如何运行for循环以通过虚拟变量运行回归

Question

I have the following code:

reg <- lm(Y ~ x1 + x1_sq + x2 + x2_sq + x1x2 + d2 + d3 + d4, df)

Where all x_i are continuous variables and d_i are mutually exclusive dummy variables (d1 is present but exclude to avoid perfect multicollinearity). Rather than including the dummy variables, I want to run separate regressions for each dummy variable == 1. I wish to achieve this through a loop in the following form:

dummylist <- list("d1", "d2", "d3", "d4")
for(i in dummylist){
   if(i==1){
      ireg <- lm(Y ~ x1 + x1_sq + x2 + x2_sq + x1x2, df)
   } else {
      Unsure what to put here
   }
}

My three(?) questions are:

1. in the first section of the -if- function, do I just include "i" before "reg" for my code to generate results "d1reg, d2reg, etc."? and,
2. included in the code above, what would I put after the -else- statement?
3. This all begs the question, is putting an if-else statement within the -for- loop the wrong approach/is there a more appropriate loop?

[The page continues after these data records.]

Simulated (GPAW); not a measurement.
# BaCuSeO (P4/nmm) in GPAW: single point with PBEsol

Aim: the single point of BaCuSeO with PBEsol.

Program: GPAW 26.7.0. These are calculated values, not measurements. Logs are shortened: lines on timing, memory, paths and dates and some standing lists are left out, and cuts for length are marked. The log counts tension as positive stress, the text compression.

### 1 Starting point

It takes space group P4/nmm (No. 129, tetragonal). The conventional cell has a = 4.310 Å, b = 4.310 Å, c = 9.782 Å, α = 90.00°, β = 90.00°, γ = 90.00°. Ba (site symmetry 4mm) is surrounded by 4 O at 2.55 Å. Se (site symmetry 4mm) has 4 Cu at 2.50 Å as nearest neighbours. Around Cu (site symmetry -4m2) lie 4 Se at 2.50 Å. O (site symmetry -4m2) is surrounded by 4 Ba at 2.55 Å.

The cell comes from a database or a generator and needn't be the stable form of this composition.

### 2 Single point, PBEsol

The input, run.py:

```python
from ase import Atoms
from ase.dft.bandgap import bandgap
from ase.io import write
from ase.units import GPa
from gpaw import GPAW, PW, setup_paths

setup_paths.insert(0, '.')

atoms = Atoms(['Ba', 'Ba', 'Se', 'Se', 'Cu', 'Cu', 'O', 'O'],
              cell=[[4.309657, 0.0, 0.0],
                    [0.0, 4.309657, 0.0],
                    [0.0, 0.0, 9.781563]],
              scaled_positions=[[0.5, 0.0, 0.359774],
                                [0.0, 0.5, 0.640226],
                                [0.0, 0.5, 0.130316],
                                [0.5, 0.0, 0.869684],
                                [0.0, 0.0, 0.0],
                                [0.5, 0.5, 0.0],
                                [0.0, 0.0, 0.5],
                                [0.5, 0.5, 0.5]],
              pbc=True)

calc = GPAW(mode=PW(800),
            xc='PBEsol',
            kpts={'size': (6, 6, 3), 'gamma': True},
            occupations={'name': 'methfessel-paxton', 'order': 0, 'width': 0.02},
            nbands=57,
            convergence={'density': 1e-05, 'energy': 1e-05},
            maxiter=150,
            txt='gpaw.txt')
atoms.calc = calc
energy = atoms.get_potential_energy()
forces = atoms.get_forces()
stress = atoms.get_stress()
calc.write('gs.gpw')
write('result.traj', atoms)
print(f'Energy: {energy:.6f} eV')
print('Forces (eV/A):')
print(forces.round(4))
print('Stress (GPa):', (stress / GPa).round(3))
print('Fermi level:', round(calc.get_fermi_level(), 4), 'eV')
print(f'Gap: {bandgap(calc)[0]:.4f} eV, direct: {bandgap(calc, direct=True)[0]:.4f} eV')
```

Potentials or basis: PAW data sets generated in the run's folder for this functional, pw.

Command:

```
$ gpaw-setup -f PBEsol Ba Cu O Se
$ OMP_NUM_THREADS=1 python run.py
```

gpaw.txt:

Sorry if this is too much, please let me know if it is and I can cut it down or separate into multiple questions. I could not find a similar question, probably as I am rather new to running loops in R and don't know what to look for.

Answer 1

1. in the first section of the -if- function, do I just include "i" before "reg" for my code to generate results "d1reg, d2reg, etc."?

Short: No

In R there are many data types. One of the more versatile once is the list object, which can store any type of object. Alternatively one could create an environment to store the lists within, but that is a bit overkill.

If you know roughly how many elements should be in your list, the easiest is to initialize it prior to your loop as

n <- 3
regList <- vector(mode = "list", length = n)
# Optional naming:
#names(regList) <- c("d1 reg", "d2 reg", "d3 reg")

In your loop you then fill in your list iteratively:

for(i in seq_along(regList)){
   regList[[i]] <- lm(...)
}

2. what would I put after the -else- statement? This all begs the question,

It is not entirely clear what you want here. Either you want to 'only' include the seperate dummy variables. For this the simplest is likely to save your formula and updating it iteratively.

form <- Y ~ x1 + x1_sq + x2 + x2_sq + x1x2
for(i in seq_along(regList)){
   #paste0 combine strings. ". ~ . + d1" means take the formula and add the element d1 
   form <- update(form, as.formula(paste0(". ~ . + d", i)) 
   regList[[i]] <- lm(form, data = df)
}

or maybe you are actually trying to run separate regressions on the subset where d[i] == 1 . This can actually be done with lm itself

form <- Y ~ x1 + x1_sq + x2 + x2_sq + x1x2
d <- list(d1, d2, d3)
for(i in seq_along(regList)){
   #Using the subset argument
   regList[[i]] <- lm(form, data = df, subset = which(d[[i]] == 1))
   #Alternatively:
   #regList[[i]] <- lm(form, data = subset(df, d[[i]] == 1))
}

Disclaimer: It is not entirely clear if d1, d2, d3 is a part of df. In this case the example below would work

   regList[[i]] <- with(df, lm(form, subset = which(d[[i]] == 1)))

3. is putting an if-else statement within the -for- loop the wrong approach/is there a more appropriate loop?

In this case it is not clearly the correct approach. But it isn't the wrong approach either in all circumstances. Here it just doesn't serve a clear purpose. And note that i in dummylist would return "d1", "d2", "d3", "d4" as the variables have been quoted, rather than directly placed within the list.

However another thing to address, is whether you have transformed the variables yourself, before performing your linear regression. Note that R 's internal function allows you to do this directly in the formula , and doing this will allow it to help you avoid dummy-mistakes, such as testing variables for which an interaction exists, unless it is very very much what you wanted to do. For example i assume x1_sq = x1^2 . Maybe d1, d2, d3 are all contained in a variable d ? In these cases you should use the original variables as shown below:

lm(formula = Y ~ poly(x1, 2, raw = TRUE) + poly(x2, 2, raw = TRUE) + x1:x2, data = df ) #+d if d1, d2, d3 is part of the formula

poly being the second order polynomial and raw = TRUE returning the parameters as x1 + I(x1^2) rather than the orthogonal representation.

If one does this, the output of drop1 , anova etc. will take into account that it should not test the first order variables to the second order interactions.